Province would also establish greater rights and protections for digital platform workers
Following several announcements of late around a worker rights, the Ontario government is focusing on gig workers.
In introducing the Working for Workers Act, 2022 (Working for Workers Act 2) today, the provincial government is looking to establish a minimum wage and other foundational rights for digital platform workers who offer rides or deliver food and other items for companies such as Uber, Door Dash and Instacart.
“Those rights include more clarity around hours and pay calculation, protection against dismissal from a digital platform without proper notice or explanation, and the guarantee that any tips or gratuities workers earns will remain where they belong — in that worker’s pocket,” says Premier Doug Ford.
The government’s proposals would enshrine rights and protections for digital platform workers that include:
- earning at least the general minimum wage for time worked
- the right to keep their tips along with regular pay periods
- the right to information and clarity around algorithms including:
- how pay is calculated
- how and why a worker might be penalized in the allocation of work
- written notice if they are being removed from the platform and why
- the right to resolve their work-related disputes in Ontario
- protection from reprisal should they seek to assert their rights.

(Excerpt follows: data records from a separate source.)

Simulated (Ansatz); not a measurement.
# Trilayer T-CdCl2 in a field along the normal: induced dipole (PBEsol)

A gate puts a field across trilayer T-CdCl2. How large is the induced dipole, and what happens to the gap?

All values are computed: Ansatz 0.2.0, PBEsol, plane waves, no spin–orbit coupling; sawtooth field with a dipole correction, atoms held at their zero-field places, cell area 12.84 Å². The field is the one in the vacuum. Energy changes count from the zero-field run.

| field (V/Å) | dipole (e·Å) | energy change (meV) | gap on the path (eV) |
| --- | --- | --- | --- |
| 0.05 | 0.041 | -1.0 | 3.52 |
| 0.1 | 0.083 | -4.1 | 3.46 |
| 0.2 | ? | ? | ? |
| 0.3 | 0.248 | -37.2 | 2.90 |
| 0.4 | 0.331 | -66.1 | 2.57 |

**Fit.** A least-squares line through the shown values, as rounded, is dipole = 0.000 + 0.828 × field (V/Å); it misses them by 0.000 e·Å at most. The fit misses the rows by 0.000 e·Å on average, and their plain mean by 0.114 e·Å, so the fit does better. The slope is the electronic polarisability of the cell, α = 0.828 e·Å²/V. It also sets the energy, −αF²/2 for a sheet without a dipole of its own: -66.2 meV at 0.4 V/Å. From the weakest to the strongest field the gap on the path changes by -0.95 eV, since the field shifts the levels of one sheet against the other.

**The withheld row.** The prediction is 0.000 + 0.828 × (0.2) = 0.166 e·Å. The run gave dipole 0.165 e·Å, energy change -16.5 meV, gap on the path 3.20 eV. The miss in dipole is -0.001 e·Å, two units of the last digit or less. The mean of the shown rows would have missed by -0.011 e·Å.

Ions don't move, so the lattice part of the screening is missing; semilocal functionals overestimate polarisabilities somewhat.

Ontario has also introduced recent legislation around:
- employer surveillance of employees
- the “right to disconnect” from work
- creating a portable benefits program
- removing barriers for out-of-province workers.
“No one working in Ontario should ever make less than minimum wage for an hour's work," said Monte McNaughton, minister of labour training and skills development.
“No one working in Ontario should be dismissed without notice, explanation, or recourse. No one should have to travel out of the country to resolve a workplace dispute or sign a contract they do not understand. These core rights are a foundation in our mission to help all workers earn bigger paychecks to take care of their families, not an endpoint.”
Back in December, several groups were unhappy with recommendations made in a report by the Ontario Workforce Recovery Advisory Committee (OWRAC) for gig workers.
In August, Uber released a blueprint or “industry approach” for its Flexible Benefits Fund. The fund would be enabled by provincial governments and managed by industry for delivery and rideshare app-based platforms, says Uber.
Uber also released a Flexible Work+ proposal which called on provincial governments to set up an alternative set of regulations to govern gig workers and offer them "self-directed benefits" and "enhanced worker protections”.